Royal Bank of Scotland looks increasingly likely to shelve plans to sell its insurance arm and turn instead to smaller deals to strengthen its capital base.

RBS announced plans in April to sell RBS Insurance, the largest car insurer in Britain. But trading conditions have deteriorated and the top prospects have pulled out, leaving the bank with the unpalatable prospect of selling an attractive asset at a steep discount to its target price of about pound(s)7 billion, or $14 billion.

The outcome, bankers and analysts say, could be scrapping the sale, which RBS was never enthused about anyway.

"It looks now as if there is a less than a 50 percent chance they will sell the business," said Leigh Goodwin, analyst at Fox-Pitt Kelton. "If they didn't get the right price from Zurich, why would they get a better price from Allstate?"

Zurich Financial Services had been seen as the front-runner to buy the insurance arm of RBS but pulled out last month, leaving Allianz of Germany and the American company Allstate as the last serious bidders, people with direct knowledge of the matter have said. Travelers Insurance has also been named as a potential buyer, though the same people say its interest has cooled.

"Clearly RBS would have liked the flexibility," Goodwin said. "But most investors would rather they didn't sell the business in a forced sale. It's not as if it's a bad business, and selling it would be dilutive to earnings."

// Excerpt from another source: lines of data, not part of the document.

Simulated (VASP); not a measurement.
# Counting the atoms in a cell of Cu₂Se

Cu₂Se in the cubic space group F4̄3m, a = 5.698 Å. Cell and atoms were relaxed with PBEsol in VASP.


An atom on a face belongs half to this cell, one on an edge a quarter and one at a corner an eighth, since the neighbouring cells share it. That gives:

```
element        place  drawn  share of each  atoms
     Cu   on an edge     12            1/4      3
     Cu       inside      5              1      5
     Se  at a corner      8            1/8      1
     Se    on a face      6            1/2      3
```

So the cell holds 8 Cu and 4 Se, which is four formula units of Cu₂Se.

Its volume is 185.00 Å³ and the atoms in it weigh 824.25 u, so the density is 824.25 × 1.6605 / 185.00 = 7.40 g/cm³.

RBS, the second-largest British bank after HSBC, said in April that it was targeting a core tier 1 ratio - a measure of a bank's ability to cover losses - of more than 6 percent at the end of this year, taking on a bigger capital cushion than in the past to protect it in more turbulent market conditions.

That target, however, includes both the bank's pound(s)12 billion rights issue, completed last month, and a pound(s)4 billion increase in capital from asset disposals, most of that from the sale of RBS Insurance.

Its core tier 1 ratio was less than 5 percent before the fund- raising, one of the lowest in the industry; its purchase of parts of ABN AMRO and big write-downs had stretched an already tight balance sheet.

RBS said in April that there was scope for "fewer disposals" while still meeting its capital ratio target. Several smaller assets are still on the block.

Exane BNP Paribas estimates that smaller deals could add up to about pound(s)1 billion in gains, leaving RBS just shy of its 6 percent target.

It will have even more options open in 2009, when it will be able to sell its 5 percent stake in Bank of China, currently worth about $7 billion.

"Even without a sale of Direct Line, we think RBS can get jolly close to its new 6 percent target," BNP analysts said, referring to a car insurance brand owned of RBS Insurance.

Adding to the sale of Angel Trains last month, which increased capital by pound(s)250 million to pound(s)300 million, RBS is expected to sell ABN AMRO units in Australia and New Zealand, worth about pound(s)400 million, in the coming weeks, despite the exit of one high-profile bidder, National Australia Bank.

RBS may also sell its Spanish insurance joint venture, which could be broken out from its broader insurance unit.

It may also soon reach a deal to offload its half share in Tesco Personal Finance, its venture with the British retailer, which is expected to fetch about pound(s)1 billion, an pound(s)800 million capital gain.

In both cases, the stakes are expected to be sold to the joint venture partners, Bankinter and Tesco.

All of these would be dwarfed, however, if the bank did sell RBS Insurance. A price tag of pound(s)6 billion, which is below the target price set by RBS, would result in a capital gain of pound(s)2.7 billion, increasing the core tier 1 ratio by 0.51 percentage point, analysts at the brokerage firm Cazenove have estimated.

But that now looks increasingly difficult.